Data also shows that private renters are now more likely than ever to be families with children as home ownership is pushed further and further of reach. In 2015-16, 37 per cent of those renting privately were families with dependent children – up from 30 per cent a decade earlier.

Campaigners called on the Government to do more to protect private renters.

Anne Baxendale, director of communications, policy and campaigns at Shelter, said: “Too many private renters are having to shell out huge chunks of their monthly wages for the privilege of living in grim, damp, mould-riddled flats.

“It’s not uncommon for us to hear from renters who feel powerless and worry they could be evicted if they complain to their landlord, so decide to put up with these poor conditions instead.

“The government needs to do much more to help private renters and can start by giving them longer tenancies so they have the clout to complain to landlords without worrying about being thrown out.”

Dan Wilson Craw, director of Generation Rent, said: Private renters who live in unsafe homes rely on local council officials to force their landlord to make improvements. Recent changes to the law – to protect such tenants from eviction, and to help councils recover the costs of their enforcement work – have not been fully tested yet, but the deep budget cuts will continue to restrict councils’ capacity to carry out inspections, let alone root out the worst offenders.

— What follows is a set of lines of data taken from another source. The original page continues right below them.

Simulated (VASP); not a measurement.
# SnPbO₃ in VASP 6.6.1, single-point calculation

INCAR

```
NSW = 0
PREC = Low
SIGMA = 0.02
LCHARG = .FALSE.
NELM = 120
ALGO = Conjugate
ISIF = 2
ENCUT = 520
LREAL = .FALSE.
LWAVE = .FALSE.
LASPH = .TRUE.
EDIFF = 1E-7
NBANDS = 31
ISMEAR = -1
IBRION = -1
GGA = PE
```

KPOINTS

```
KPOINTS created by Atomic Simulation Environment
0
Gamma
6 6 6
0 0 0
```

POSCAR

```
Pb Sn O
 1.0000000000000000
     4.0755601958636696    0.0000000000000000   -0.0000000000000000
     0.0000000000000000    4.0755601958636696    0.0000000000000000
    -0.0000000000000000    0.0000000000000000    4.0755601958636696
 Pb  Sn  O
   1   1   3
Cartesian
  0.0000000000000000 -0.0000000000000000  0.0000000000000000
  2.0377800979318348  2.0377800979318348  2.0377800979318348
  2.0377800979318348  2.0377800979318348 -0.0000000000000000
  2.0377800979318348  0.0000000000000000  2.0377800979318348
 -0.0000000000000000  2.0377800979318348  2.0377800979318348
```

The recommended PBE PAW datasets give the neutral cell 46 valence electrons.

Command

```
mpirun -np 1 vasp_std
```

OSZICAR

A spokesman for the Department for Communities and Local Government said: “While the number of homes failing to meet the Decent Homes Standard has gone down since 2007, we know there’s more to do.

"Our Housing and Planning Act introduced strong measures to crack down on rogue landlords and drive up standards. We’re also looking at further action, set out in our recent Housing White Paper, to improve the decency and safety of rental properties. This includes greater protection for thousands of vulnerable tenants.”